The heart of the battle...
In the end, the Imperial cavalry on both sides was defeated, and while I'd driven off two-thirds of the Swedish front line, my tercios were too degraded to beat through the second line, and in fact one of my tercios was hung up by a small commanded shot force and couldn't even reach the Swedish second line by the time we called the game.  It was like terriers nipping at the knees of a Great Dane.

In the afternoon slot I ran Songs of Drums and Shakos again, this time the "Troubles with the Ladies of Spain" scenario I haven't gotten to at other cons.  In this, a French general was liaising with his Spanish mistress at one of her family estate's farmhouses when the two of them have a spat.  She runs off to tell the British where he is, meanwhile her maid narcs on her to the French, who send off for reinforcements.
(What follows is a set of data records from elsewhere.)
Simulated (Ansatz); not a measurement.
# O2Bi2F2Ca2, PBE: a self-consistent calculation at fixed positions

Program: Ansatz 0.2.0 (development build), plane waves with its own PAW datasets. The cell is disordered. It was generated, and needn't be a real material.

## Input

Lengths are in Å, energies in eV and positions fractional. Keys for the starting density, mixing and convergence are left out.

So we have a very small force of French voltigeurs in a walled farm enclosure protecting a general who's decided the fuss isn't worth worrying about and has gone back to bed, needing five turns to get himself up, dressed, and mounted to make his escape when the British DO arrive.

The British have forces of lights and the 95th coming to apprehend (or shoot, the troops don't have a preference) the general.  At some point the French reinforcements - a small squad of mounted dragoons - will arrive.  As a four player game, versus its original two player incarnation, I just bulked up each of the four forces so they were worth about 350-400 points apiece.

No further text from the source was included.